Sunday, February 28, 2010

In Search of the Muse


A twitter conversation started by Carrie Ryan prompted a bunch of writers to blog (and tweet) about their muse. I can't help adding in my two cents. The subject fascinates me. For years, I've been on a quest to find out exactly where these spurts of creativity come from. I've read books, collected anecdotes, and searched out academic studies.
So far, all I have are questions: Do we all possess the ability to have those creative moments? Do they come from a higher power or are we simply tuning into our own alpha brainwaves? Do we cultivate them through playfulness or discipline? Why can some people tap into them so easily while others struggle?
I've never labeled it a muse, but I've had my moments of insight. I'm working on a story and BLAMMO! -- an idea comes out of nowhere. Suddenly I can't type fast enough.
There's something addictive about watching your words pour out onto a page. I'd give up barefoot walks on the beach and even chocolate (yes, I mean the bittersweet kind with the candied ginger) before I'd give up those moments.
It doesn't happen often. To tell the truth, those times are few and far between. It's not like I sit around and wait for inspiration. If you want to get a book finished, you have to write. Most of the time, I take it word by word and page by page. Of course I have those days where I'd rather be watching a rerun of Househunters on HGTV than fixing that plot hole in chapter thirteen, but that comes with the territory. Writing is hard work. It's filled with challenges. Facing those challenges is part of the adventure.
But every time I open up my word processor, I wonder if this will be the day where I'll have one of those moments.
Hey, a writer can dream...


Thursday, February 18, 2010

Magnet Poetry Addictions



My name is Nan Marino, and I am a magnet poetry addict.
They say admitting it is the first step--although it's an addiction I'm not ready to give up.
Those little square words are splattered all over my refrigerator. There are no artful arrangements. Some words are upside down. Some are clumped together. It's a mess. But I love the carelessness, the playfulness, and I can live with the chaos.

One of my favorite things about the magnet words is the font. I'm told that its called Coronet and was designed to "combine old fashioned charm with modern typographic sensibilities." *sigh*



It's fun to word gather. Pick the ones you like and then see if you can turn the jumble into a thought.

Sometimes you don't have all the words you need. Two choices here: Either figure out another way to say it or buy another box of words.


I love seeing the actual physical words in front of me. There's something about the way the each individual word is presented that makes even the most humble word special. I've noticed that seeing the physical word makes me put combinations together that I normally wouldn't.
It makes me look at words differently.


Monday, February 15, 2010

Hey Chicago Public Library! Thanks!




The Chicago Public Library published their Best of the Best 2010: Best Books for Great Kids list yesterday. Neil Armstrong is My Uncle... is on it! I'm thrilled! I'm a public librarian too so being on a list that's compiled by other librarians means the world to me. Thank you Chicago Public Library!
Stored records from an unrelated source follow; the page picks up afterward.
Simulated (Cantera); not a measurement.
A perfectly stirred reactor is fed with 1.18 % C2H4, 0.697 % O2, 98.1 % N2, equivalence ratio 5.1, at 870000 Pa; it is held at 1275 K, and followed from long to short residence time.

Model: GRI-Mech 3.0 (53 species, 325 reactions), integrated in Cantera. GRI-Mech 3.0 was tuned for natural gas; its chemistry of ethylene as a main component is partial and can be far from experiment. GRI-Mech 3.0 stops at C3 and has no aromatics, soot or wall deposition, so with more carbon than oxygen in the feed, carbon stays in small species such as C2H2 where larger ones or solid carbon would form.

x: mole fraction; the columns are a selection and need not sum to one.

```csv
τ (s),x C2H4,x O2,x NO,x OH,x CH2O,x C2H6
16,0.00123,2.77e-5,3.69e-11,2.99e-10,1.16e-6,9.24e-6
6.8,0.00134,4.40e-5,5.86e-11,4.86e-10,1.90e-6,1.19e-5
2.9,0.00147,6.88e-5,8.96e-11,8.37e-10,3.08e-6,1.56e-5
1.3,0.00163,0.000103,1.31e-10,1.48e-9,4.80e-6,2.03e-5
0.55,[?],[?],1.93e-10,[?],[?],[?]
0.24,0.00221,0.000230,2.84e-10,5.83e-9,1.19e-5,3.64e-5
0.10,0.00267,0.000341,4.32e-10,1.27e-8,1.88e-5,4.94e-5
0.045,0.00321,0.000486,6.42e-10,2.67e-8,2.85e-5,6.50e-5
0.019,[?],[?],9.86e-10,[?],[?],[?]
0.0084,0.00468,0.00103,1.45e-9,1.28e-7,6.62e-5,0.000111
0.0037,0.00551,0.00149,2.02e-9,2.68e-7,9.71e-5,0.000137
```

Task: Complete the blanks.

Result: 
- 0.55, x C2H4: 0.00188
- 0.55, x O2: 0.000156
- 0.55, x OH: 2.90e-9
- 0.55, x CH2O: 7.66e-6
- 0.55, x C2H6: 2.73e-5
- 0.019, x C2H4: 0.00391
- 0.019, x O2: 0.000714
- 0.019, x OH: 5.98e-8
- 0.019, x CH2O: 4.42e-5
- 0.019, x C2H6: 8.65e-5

Picture: Valentine's Day rose from my husband

Saturday, February 6, 2010

The First Time I Fell In Love...


I was ten.
Oh sure, there were times before that when I thought it was the real thing. There was that flirtation in kindergarten with a character named Sam (but he was such a fussy eater). And there were a few brief dalliances in second and third grade. To be honest, I hardly remember their names.
Don't think for a moment that my tender age meant it wouldn't last forever. Years later (okay, let's be honest and say decades later) I still think about it. The real thing happened in fourth grade. It was the first time I ever fell in love... with a book (and a book character).
Lucy Maud Montgomery's Anne of Green Gables was my first love.
It happened fast, before Anne Shirley walked on the roof, or met her best friend, Diana, or got called "carrots" by Gilbert Bylthe. The moment she said the words "Anne with an e" and wished her name was Cordelia, I was hooked. It seems she had me at hello. (btw, I know I'm not the only one. If you love this book, I bet you fell for it at the "Anne with an e" part too.)
I remember other moments: how she thought it would be perfectly fine to spend a moonlit night sleeping in a cherry tree and how thrilled she was to drive under a canopy of flowering trees and how she gave everything a better name (I still rename things. I'm not sure if I picked it up from this story or if it's something Anne and I always had in common).
I only read the book once. It never occurred to me to read it again, and I never moved on to the rest of the Anne books either. In my ten-year-old mind, this was a perfect moment. Why ruin it with repetition and destroy a wonderful memory?
But yesterday, I was in a perfect moment/memory destroying mood. I wondered if the decades blurred the imperfections or if I'd fall in love all over again. So for the first time since I was ten, I read the first three chapters.
Here's what I learned:
Anne Shirley doesn't even appear in chapter one. (Hmm. So does the first chapter build suspense for the big meeting or should Lucy M. Montgomery have moved into the action faster?). The first sentence is 137 words long, not exactly the short, attention-grabbing hook we look for nowadays. Of course, the book is over a hundred years old. Perhaps in 1908, lengthy opening sentences were the norm. But that first line still grabbed me. In those scant 137 words, I knew all about the neighbor, Rachel Lynde (aka, the nosiest person in town).
And Anne? When she finally shows up in chapter two, she steals my heart all over again. I was amazed at how much I
remembered. As soon as we meet her, she talks about that wild cherry tree: "...it would be lovely to sleep in a wild cherry-tree all white with bloom in the moonshine, don't you think?" And she calls the "the long canopy of snowy fragrant blooms" the first thing she ever saw "that couldn't be improved upon by imagination" and renames Barry's Pond the "lake of shining waters". And of course, she talks about her name "Anne with an e" (which I agree is so much more 'distinguished' than Ann.)
I wish I could congratulate myself for having extraordinary powers of retention. The truth is that my mind is often sieve-like.
Remarkably important pieces of information often pass through my brain, unnoticed by my memory. But Anne of Green Gables isn't locked into my mind. It's etched into my heart. And when something touches your heart, you remember.